Thank you. We will now be conducting a question and answer session. If you would like to ask a question, please press star 1 on your telephone keypad. A confirmation tone will indicate that your line is in the question queue. You may press star 2 if you'd like to remove your question from the queue. For participants using speaker equipment, it may be necessary to pick up your handset before pressing the star keys. One moment, please, while we poll for questions.
Thank you. Our first question comes from Josh Young with Bison.
Please proceed with your question.
Hey, guys. So just want a little more clarity on these first Merrimack wells that you just announced. Can you talk about how many days of production the initial rates you described represent? And it sounded like production was still inclining. And then just want to clarify that the production rate is per well and not for the two wells combined.
Yeah, morning, Josh. Great questions. Yes, the production profile is still increasing. They've been online just under 30 days. And like I mentioned in my remarks earlier, We anticipate the gas specifically to go from its current rate of roughly 400 NCF a day to just over a million.

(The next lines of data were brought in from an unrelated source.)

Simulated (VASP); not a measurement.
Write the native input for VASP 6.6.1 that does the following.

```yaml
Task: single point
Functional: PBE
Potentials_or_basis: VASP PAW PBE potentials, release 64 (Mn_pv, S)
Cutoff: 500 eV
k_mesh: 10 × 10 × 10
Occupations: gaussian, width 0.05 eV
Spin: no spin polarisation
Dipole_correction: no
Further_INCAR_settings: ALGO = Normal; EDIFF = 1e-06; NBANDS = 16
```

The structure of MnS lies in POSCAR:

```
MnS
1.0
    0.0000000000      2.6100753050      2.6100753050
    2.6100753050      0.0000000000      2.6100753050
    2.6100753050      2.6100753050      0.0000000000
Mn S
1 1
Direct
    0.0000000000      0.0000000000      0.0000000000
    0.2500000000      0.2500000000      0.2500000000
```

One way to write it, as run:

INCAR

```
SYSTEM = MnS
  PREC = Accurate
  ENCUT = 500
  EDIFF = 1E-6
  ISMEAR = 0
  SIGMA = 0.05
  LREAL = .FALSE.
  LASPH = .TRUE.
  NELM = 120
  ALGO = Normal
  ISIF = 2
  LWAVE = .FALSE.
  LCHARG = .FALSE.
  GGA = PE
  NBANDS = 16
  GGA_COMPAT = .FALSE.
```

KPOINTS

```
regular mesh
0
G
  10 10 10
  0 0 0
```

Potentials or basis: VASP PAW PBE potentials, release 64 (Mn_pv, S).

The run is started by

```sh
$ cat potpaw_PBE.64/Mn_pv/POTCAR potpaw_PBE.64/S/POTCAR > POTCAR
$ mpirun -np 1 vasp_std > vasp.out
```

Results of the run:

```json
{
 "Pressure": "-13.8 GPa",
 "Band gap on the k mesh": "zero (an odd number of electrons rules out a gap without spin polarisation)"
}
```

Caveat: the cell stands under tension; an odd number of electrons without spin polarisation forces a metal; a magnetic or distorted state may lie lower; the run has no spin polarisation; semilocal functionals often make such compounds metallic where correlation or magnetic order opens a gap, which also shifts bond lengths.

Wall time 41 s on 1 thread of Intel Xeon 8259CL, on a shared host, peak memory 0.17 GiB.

Okay, great. And again, that's per well, 400 barrels a day. Great. Okay. And then just to follow up on capital return, you guys have an approved buyback. I asked this on the last call and prior ones. It does seem odd to have cash build on the balance sheet, have an approved buyback, have a stock price down, and have the company not execute on it. Could you clarify a little bit what was intended with that approved buyback, as well as what the company is planning for this cash that's building on the balance sheet?
Sure, Josh. I'm going to let a lot add in here, but before I do, I just want to reinforce the This is something we look at routinely and a significant priority. We discuss the topic daily and monitor the markets. As you know, the board approved a 10B18 program to take advantage of significant dislocations in the marketplace. However, I'll point out that the 10B18 is restrictive when you have material non-public information. Because we're active in the M&A space, it can really limit the window to take advantage of the significant dislocations. that may be situational. We have raised the topic of a 10 program as an alternate with the board and continue to evaluate considerations for share repurchases, return of capital, and strategic uses of cash. I'd also kind of point out that our share price performance has improved substantially since early last year. So relative to that period, there's less consistent dislocations on a day-to-day basis that creates a broad window of opportunity relative to the 10B18 program. Josh, this is Salah. I'll add to that just a little bit.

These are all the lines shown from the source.